PROJECTS

beyond formosa

132 years after Elisabet Ney built her home studio, Formosa, on what was then the edge of town on a prairie, and 113 years after the site became the first art museum in Austin and second in the state, the City of Austin Parks and Recreation Department in partnership with the Friends of the Elisabet Ney Museum will undertake an expansive project to create a new cultural experience for our city. For significant improvements to be made, the facility will be closed to the public December 30, 2024 through Summer 2026. 

The interpretive project endeavors to re-assess Ney’s life, artwork, legacy, landscape, process, and evaluate how the 2.5-acre wild respite in the middle of the city could be best protected, revitalized, and refocused to serve the communities and visitors of today and the decades to come. The museum honors and carries on Elisabet Ney’s spirit while also bringing it into the twenty-first century with a thriving contemporary arts program celebrating the commonalities between 19th-century art and modern times through the lens of artists. After an eight-month public engagement initiative in partnership with expert consultancies, historians, and advocates—backed by a volunteer-led fundraising campaign, and various grants, the Elisabet Ney Museum is entering a once in a lifetime transformation.

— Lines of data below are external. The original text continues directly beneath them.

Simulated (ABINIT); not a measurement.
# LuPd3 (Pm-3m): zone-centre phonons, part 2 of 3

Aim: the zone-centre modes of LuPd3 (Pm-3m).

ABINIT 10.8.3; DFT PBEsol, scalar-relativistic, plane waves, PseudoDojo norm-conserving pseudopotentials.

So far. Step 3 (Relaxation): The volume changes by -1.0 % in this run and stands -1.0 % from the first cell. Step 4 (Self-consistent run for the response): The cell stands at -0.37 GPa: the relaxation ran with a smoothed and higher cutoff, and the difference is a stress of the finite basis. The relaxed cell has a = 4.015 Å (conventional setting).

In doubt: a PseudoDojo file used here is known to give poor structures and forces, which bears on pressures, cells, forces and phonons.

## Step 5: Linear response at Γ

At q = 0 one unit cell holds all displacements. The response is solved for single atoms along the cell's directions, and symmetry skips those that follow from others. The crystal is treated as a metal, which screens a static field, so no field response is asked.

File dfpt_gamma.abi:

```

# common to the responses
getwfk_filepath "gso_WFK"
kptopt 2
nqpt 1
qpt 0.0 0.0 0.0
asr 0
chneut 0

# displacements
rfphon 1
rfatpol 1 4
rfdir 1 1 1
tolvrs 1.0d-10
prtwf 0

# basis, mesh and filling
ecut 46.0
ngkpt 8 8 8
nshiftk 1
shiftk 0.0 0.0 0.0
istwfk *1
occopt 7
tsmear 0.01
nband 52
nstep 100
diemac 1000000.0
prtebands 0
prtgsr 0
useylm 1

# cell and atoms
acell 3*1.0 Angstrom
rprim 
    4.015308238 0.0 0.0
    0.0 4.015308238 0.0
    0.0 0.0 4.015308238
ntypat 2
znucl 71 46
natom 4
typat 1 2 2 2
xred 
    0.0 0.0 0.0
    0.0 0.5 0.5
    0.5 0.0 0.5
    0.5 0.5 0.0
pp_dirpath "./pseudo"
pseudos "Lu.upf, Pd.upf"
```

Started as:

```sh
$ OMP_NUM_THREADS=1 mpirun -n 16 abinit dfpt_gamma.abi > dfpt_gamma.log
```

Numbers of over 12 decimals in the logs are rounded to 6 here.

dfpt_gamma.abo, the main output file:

The Elisabet Ney Museum will close on December 30, 2024 for a Capital Improvement Project, to start in early 2025. Work on the approximately 3,700 square foot museum facility will include restoration of original exterior wood doors and windows, upgrades and replacement of the Heating, Ventilation, and Air Conditioning system, replacement of the exhibit and general lighting systems, repairs to the roof, masonry, plumbing, and interior finishes. Exterior work includes replacing the pedestrian bridge across Waller Creek and installation of accessible pathways, to better connect the museum’s grounds. The site work also includes approximately 20,000 square feet of Waller Creek bank stabilization.

The Elisabet Ney Museum sits in the historic Hyde Park Neighborhood of Central Austin and is visited by 21,000 local, national, and international guests each year. The Museum is listed on the National Register of Historic Places, designated as a Texas State Antiquities Landmark, a Recorded Texas Historic Landmark, a City of Austin Historic Landmark, a contributing site to the Hyde Park National Register Historic District and the Hyde Park Local Historic District, and is a member of the National Trust for Historic Preservation's Historic Artists’ Homes and Studios program. Funding for this restoration project is provided through 2012 Bond, Proposition 14, the Parkland Dedication Fund, the Historic Preservation Fund, and contributions from the Friends of the Elisabet Ney Museum. This project is located within zip code 78751 (District 9).

A rehabilitation plan to address the museum’s historic landscape funded by individual supporters, multiple grants (including from the Stillwater Foundation, National Trust, City of Austin Economic Development Department, and Austin Parks Foundation), and the Friends of the Elisabet Ney Museum will be completed in 2024. This plan designed by Ten Eyck Landscape Architects and Co’Design was created in collaboration with extensive community input and will improve access to the museum’s 2.5 acres of wilderness, create an outdoor classroom space, and a new entryway plaza.  Additionally, the museum's new interpretive plan, begun in 2023 with MuseWork and Creative Policy and informed by extensive research and a robust public engagement campaign, will be activated during the final stages of the construction project and be implemented upon reopening. The entire project is expected to be completed Fall 2026.

The goals are to preserve Formosa, the world’s largest collection of Ney’s artworks housed in the studio, and key historical ecological elements of the property while updating access, safety, climate control for the collection, gathering places, and opportunities to engage all in a holistic and forward-looking way. The overall transformation is aimed at sustainability and broadening the experience for visitors to engage with Ney’s life work, artistic process, lived experience, world view, and the symbolism of her story against the backdrop of tomorrow. The intent is for anyone who arrives at the Elisabet Ney Museum to feel welcome, inspired, and reinvigorated.